Turkey Crackdown Chronicle: Week of June 17

People watch an election rally for President Erdoğan in Mardin, on June 20. An OSCE report released ahead of Turkey's elections highlights the restrictive environment for the press. (Reuters/Goran Tomasevic)

People watch an election rally for President Erdoğan in Mardin, on June 20. An OSCE report released ahead of Turkey's elections highlights the restrictive environment for the press. (Reuters/Goran Tomasevic)
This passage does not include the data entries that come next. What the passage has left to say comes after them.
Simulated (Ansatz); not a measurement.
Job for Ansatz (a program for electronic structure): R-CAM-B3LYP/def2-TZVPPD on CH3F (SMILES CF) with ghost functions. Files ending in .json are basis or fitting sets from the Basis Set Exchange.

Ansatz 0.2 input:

Ahead of election, OSCE highlights restrictive media environment
In a report on Turkey’s elections this month, the Organization for Security and Co-operation in Europe (OSCE) said, “The media landscape is dominated by outlets whose owners are considered affiliated with the government or depend on public contracts.” The report added that Turkey’s constitution “Contains a general provision regarding the right to freedom of expression, but also restrains it by allowing restrictions on media, including under anti-terror and internet laws.”

Journalists arrested

President’s son uses court order to block news stories about him

An Istanbul court on June 19 ruled that access to 24 online news stories about the President’s son, Ahmet Burak Erdoğan, be blocked in the country, according to a tweet by academic and cyber rights activist Yaman Akdeniz. The court ruled that the news site violated the personal righs of Ahmet Erdoğan.

Ahmet Erdoğan filed a complaint to the court the previous day, after several news outlets reported on a political rally in which a presidential candidate from an opposition party made reference to a 1998 incident in which Ahmet Erdoğan hit a woman in his car, who later died. Erdoğan was acquitted of wrong doing in the case.